In the 1920s, well before diamonds become “forever,” jewelers attempted to popularize engagement rings for men (Zabell 2014). From the jewelers’ perspective, men wearing engagement rings would double their sales—a clear economic boon.
But despite manly names for the rings and ads featuring men holding cigarettes while sporting precious gems, the campaign made little progress. Perhaps the traditional connotation of the engagement ring as an "insurance plan" for later-jilted women—who may have lost their virginity and, for many at that time in history, much of their marriageability prospects post-engagement (Rupp 2013)—was too ingrained for couples to comprehend the sense of a male engagement ring.
Fast-forward to the 21st century when, while a gendered double standard of sexuality still remains strong, virginity is no longer a prerequisite for most women’s marriageability—and a broken engagement is far less of a stigma as well. The historic meaning of the engagement ring has been all but forgotten—many prospective grooms may buy a diamond ring without questioning why diamonds are the default or why we expect this bling to accompany proposals (Friedman 2015). Although more women do so today, there remains a strong societal norm for men to propose (Marcotte 2012); in general, women have made fewer advances toward equality in the private realms of love and family than they have in employment (England 2010).
However, expectations may be slowly changing.
A survey by The Knot suggests that 5% of newly-engaged men are advertising their “taken” status with manly bling (Zabell 2014). Some jewelers are explicitly retailing engagement rings for men—albeit generally much less expensive than those for women and sporting only a small diamond (Zabell 2014). Male celebrities, including Johnny Depp and Charlie Sheen, may be popularizing the trend (Fogarty 2014). In addition, jewelers report, gay men opt for diamond rings more often than straight men (Zabell 2014), breaking down some gendered expectations while opening new markets.
It is also possible that women’s increasing earning power is changing the gendered financial norms of courtship, updating expectations regarding the one-way gift of an expensive ring. In any case, as men in diamond rings become more common, even more males may decide that they also yearn for a bit of bling on their finger.

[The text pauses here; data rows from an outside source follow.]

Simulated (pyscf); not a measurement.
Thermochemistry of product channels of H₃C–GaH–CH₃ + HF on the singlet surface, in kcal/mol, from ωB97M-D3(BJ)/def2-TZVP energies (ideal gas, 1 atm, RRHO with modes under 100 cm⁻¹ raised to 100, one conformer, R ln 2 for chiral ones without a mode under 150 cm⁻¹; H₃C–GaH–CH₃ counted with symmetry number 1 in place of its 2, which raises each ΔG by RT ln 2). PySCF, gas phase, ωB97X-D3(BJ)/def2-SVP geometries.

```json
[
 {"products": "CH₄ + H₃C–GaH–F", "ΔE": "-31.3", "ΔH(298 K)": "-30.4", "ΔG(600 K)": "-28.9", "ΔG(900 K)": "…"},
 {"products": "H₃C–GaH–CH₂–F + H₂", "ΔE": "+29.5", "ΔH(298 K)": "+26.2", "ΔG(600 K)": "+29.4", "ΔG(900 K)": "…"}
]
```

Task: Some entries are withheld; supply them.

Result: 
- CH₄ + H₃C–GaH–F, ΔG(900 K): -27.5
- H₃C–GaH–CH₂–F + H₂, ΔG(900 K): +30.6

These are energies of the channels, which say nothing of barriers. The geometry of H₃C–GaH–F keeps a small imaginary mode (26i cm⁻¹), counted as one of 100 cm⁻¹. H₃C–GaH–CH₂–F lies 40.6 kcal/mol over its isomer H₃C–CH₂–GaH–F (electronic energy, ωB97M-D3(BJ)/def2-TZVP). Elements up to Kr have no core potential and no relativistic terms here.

Notwithstanding the problematic gendered history of female engagement rings (Rupp 2013) and the commercially invented nature of the diamond ring “tradition” in the first place (Friedman 2015), the "mangagement ring" is potentially a promisingly-egalitarian trend. Certainly, the merit of expressing our love by buying overpriced diamonds can be debated (Friedman 2015; Rupp 2013). But since it doesn’t seem that most women are likely to forego engagement rings anytime soon, the best bet for gender-egalitarian engagements may be to encourage men to start wearing rings too. Perhaps the mangagement ring can begin to erode the gendered double standards around proposals—and the related stereotypes that women want marriage more than men do. Such stereotypes are certainly inaccurate (see: McClintock 2014).